Imposing Jarl leads classic-looking squad through town in bitter cold

Jarl David Nicolson cuts an imposing figure at the head of his unusual black-painted “Stealth” galley Per Ardua, his flowing beard swept to the side by the bitterly cold wind. He has the steely gaze and self-assured demeanour befitting of a military leader.

The Vikings are being marshalled on the pier for official photographs and onlookers admire their classic red, silver and black suits. The talking point about the Jarl so far today is the splay of dark plumage across his shoulders, said to have been plucked from French cocks, which gives off a green and purple iridescence in the light.

In a rare break with tradition – perhaps unnoticed by most – the Raven Banner on the galley mast is red, not white, which it was every year for nearly a century, except in 1965 at the insistence of Jarl Tammy Moncrieff. David, an RAF veteran, apparently said: “There is no way an ex-serviceman is going to have a white flag!”

Earlier, when the squad had made an early start to its march “in ower” from the British Legion, panic briefly gripped the town’s traffic-choked backstreets. With folk arriving late the ensuing melee saw kerbs unceremoniously mounted by flapping drivers and hordes of people taking to their heels to try to reach the Esplanade in time to greet the festive throng.

Soon the pipe band was strutting down towards them, swollen greatly in volume by enthusiastic participants from south who are said to be coming up in increasing numbers to be part of the big day.

The jarl’s father, Jim Nicolson, who was jarl himself in 1979, commands the galley as usual on her short voyage into the town centre. Crouched behind him like a nest of fluffy eider duck chicks are five of the youngest boys in the squad, soaking it all in and probably already preparing for an Up-Helly-A’ life.

“It’s a day to keep movin’,” says an ex-jarl watching and reminiscing from the sidelines. He’s right. It might be a south-easterly but it has the vicious chill of an icy northerly.

There is no fear of the Jarl’s Squad feeling the cold given the speed with which they “crack at”, along the harbour front, rounding Solotti’s corner and along the street to mill around the Bill at the Market Cross.

“Right! You guys OUT!” shouts big Ivor Cluness to the cameramen lingering in the space too long. Big lenses are de rigeur these days, massed all around the Cross like weapons, pointing in the same direction and snapping happily. Who knows, perhaps a million photos might be taken today.

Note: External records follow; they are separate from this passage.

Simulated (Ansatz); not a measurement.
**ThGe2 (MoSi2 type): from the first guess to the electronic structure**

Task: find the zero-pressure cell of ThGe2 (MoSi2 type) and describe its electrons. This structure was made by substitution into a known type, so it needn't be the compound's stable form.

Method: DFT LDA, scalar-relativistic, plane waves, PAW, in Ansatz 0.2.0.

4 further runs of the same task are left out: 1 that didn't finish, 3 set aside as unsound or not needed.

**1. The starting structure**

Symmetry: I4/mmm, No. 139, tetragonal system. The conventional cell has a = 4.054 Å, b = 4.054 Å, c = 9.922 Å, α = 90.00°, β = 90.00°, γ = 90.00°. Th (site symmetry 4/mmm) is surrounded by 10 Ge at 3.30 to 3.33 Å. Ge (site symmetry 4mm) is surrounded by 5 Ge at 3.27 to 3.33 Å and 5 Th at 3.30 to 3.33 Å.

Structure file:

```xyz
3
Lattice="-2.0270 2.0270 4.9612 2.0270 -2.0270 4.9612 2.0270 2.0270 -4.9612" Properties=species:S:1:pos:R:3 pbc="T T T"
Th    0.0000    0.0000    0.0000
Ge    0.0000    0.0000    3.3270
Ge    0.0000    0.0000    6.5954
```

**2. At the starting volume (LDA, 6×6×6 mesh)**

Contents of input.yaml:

There are smiles aplenty from the exuberant warriors, notably Paul Leask, Lynden Nicolson and Michael Johnson who look as pleased as Punch.

Into this sea of men slips the Jarl’s daughter Suzanne, to be kissed by her dad and given a rousing Three Cheers for painting the Bill Head.

Soon the shout goes out “Shimmy, shimmy, shimmy boys” and the men step out to fall into line and march along Commercial Street, making to rejoin their galley next to the Bressay ferry pier. The junior jarl’s squad joins on behind the Lerwick Brass Band at the Bank of Scotland, the boys’ thin bare legs looking a bit blue in the cold.

We gather around for the traditional Coutts’ Family Ladder Show as John climbs aloft and directs his legendary father to get all 70 squad members and the Jarl perfectly aligned for those iconic galley photos. And a splendid sight they make too, scoring highly in the test of Viking warrior authenticity.

Two German visitors Sven and Pamela Kantelhardt from the city of Mainz sum it up rather well. “I guess it’s not what you see in a museum but it’s quite fun,” says Sven. “It’s a good mixture of tradition and still having fun.”

They chose to holiday in Scotland in January! The focal point of the trip was Up-Helly-A’ in Shetland. Sven writes historical novels and is interested in soaking up a bit of the festival vibe and its customs to include in a forthcoming work.

Photos and song completed, the Vikings mingle with the crowd. Squad member and Shetland Times employee Glenn Gilfillan is soon being poked, prodded and posed with. His mighty sword is proving rather heavy to wield, he says, and he has just about dislocated his shoulder already with still a good 22 hours yet to go.

He poses with returning Shetlander Brian Hunter, 70, who left Lerwick for Australia as a “£10 immigrant” when just nine years old with his father Aly Hunter. It is 20 years since he was last home and he is staying with his cousin Ivy McNeil of Scalloway.

He has his grandson Ryan over with him, who was six when he found out about his Viking heritage and wanted to visit. That was 14 years ago. “I promised to take him to see Up-Helly-A’ some day,” Brian says, “so that day is now!”

Ryan was looking forward to cutting loose with some younger folk and heading for a good time at the dance in the Holmsgarth terminal.

There are all kinds of people doing all kinds of projects dreamed up around Up-Helly-A’. One among the ranks of video and still photographers is making a special documentary over the course of two years following squad member Tommy Williamson. Jazz impresario Jeff Merrifield started filming Tommy in February last year when he had his last shave. The camera won’t stop rolling until after the Hogmanay celebrations in Edinburgh. We often hear about Up-Helly-A’ taking over your life but having every second of it filmed too has moved things onto quite another level!


Add Your Comment
  • Les Lowes

    • January 31st, 2012 17:19

    Nice piece, John.
    I could feel the icy wind as I read through it, and it captured the atmosphere beautifully.